Why does the output format of an int8_t use 4 bytes?

Question

For some testing purpose I want to display int8_t variables, cast them to uint8_t and display them again, in hexadecimal.

#include <iostream>
#include <sstream>

int main()
{
  std::int8_t t = -1;

  std::cout << std::hex << +t << std::endl;
  std::cout << std::hex << +static_cast<std::uint8_t>(t) << std::endl;


  return 0;
}

Here is my output for this program:

$ ./a.exe
ffffffff
ff

cout seems to format an int8_t as 4 bytes. Why is that? As it is a one-byte value, one would expect to see ff, like an uint8_t, which is the case in this example.

Answer 1

Why is the output format of an int8_t uses 4 bytes?

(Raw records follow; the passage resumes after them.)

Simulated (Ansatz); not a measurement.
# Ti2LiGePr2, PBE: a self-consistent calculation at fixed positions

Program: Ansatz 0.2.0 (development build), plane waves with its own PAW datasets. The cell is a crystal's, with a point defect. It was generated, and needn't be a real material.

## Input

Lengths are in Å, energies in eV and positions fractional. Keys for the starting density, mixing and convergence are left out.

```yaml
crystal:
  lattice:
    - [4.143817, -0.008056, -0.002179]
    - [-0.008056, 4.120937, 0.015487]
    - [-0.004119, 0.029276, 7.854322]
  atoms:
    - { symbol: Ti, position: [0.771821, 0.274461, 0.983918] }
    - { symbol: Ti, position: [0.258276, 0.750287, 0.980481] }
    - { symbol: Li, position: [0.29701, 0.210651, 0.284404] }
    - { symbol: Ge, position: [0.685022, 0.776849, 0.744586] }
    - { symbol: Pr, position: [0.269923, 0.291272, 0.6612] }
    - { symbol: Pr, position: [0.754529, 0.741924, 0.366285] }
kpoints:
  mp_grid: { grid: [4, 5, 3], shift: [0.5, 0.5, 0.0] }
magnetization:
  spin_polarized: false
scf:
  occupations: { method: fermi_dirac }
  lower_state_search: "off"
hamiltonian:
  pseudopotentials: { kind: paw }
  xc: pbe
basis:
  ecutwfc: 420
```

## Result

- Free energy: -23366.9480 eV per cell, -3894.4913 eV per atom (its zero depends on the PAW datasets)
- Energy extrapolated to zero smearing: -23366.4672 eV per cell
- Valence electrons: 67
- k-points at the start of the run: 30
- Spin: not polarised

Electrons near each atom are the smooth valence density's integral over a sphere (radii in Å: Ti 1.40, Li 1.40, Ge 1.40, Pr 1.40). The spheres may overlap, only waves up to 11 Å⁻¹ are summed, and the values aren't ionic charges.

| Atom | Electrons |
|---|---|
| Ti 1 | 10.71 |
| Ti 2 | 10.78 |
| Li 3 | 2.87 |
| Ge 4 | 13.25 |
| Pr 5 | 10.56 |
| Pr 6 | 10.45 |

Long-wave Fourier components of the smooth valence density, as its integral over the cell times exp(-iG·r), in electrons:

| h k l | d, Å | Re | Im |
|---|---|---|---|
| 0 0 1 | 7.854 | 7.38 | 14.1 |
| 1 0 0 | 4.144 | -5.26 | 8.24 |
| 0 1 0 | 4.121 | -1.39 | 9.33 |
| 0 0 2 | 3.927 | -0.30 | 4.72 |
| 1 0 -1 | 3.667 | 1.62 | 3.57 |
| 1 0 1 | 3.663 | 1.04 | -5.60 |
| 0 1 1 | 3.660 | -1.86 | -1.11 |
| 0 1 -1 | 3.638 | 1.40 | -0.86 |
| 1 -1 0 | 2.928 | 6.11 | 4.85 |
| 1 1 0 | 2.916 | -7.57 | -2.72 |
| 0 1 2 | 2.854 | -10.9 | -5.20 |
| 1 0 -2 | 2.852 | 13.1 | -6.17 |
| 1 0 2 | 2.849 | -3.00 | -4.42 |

It doesn't. You're outputting an int, not a int8_t.

---

To stream a uint8_t to std::cout with lexical conversions, you have correctly used + to trigger a promotion to int (needed because char and related types do not undergo lexical conversion with IOstreams).

But then… you've promoted it to int. So you see int-like things.

Your second line is good and ensures you don't fall foul of sign extension.

Answer 2

The problem is that you use the unary arithmetic operator + which performs integer promotion. So your int8_t is promoted to an integer. Which with your compiler and set up is 32 bits.

The built-in unary plus operator returns the value of its operand. The only situation where it is not a no-op is when the operand has integral type or unscoped enumeration type, which is changed by integral promotion, e.g, it converts char to int or if the operand is subject to lvalue-to-rvalue, array-to-pointer, or function-to-pointer conversion.

Source: https://en.cppreference.com/w/cpp/language/operator_arithmetic

The operand of the unary + operator shall have arithmetic, unscoped enumeration, or pointer type and the result is the value of the argument. Integral promotion is performed on integral or enumeration operands. The type of the result is the type of the promoted operand.

Source C++ Standard § 8.3.1.7

Answer 3

A little addition to the existing answers

auto x1 = static_cast<int8_t>(-1);
// x1 has type int8_t and contains value -1

auto x2 = static_cast<uint8_t>(-1);
// x2 has type uint8_t and contains value 255 !
// uint8_t cant represent value -1

// promotion to int
auto y1 = +x1; // y1 has type int with value -1
auto y2 = +x2; // y2 has also type int with value 255

std::cout << y1 << "\n";  // output "-1"
std::cout << y2 << "\n";  // output "255"

std::cout << std::hex << y1 << "\n"; // output "ffffffff" for hex representation of -1
std::cout << std::hex << y2 << "\n"; // output "ff" for hex representation of 255

I hope this code snippet makes it l little bit easier to understand.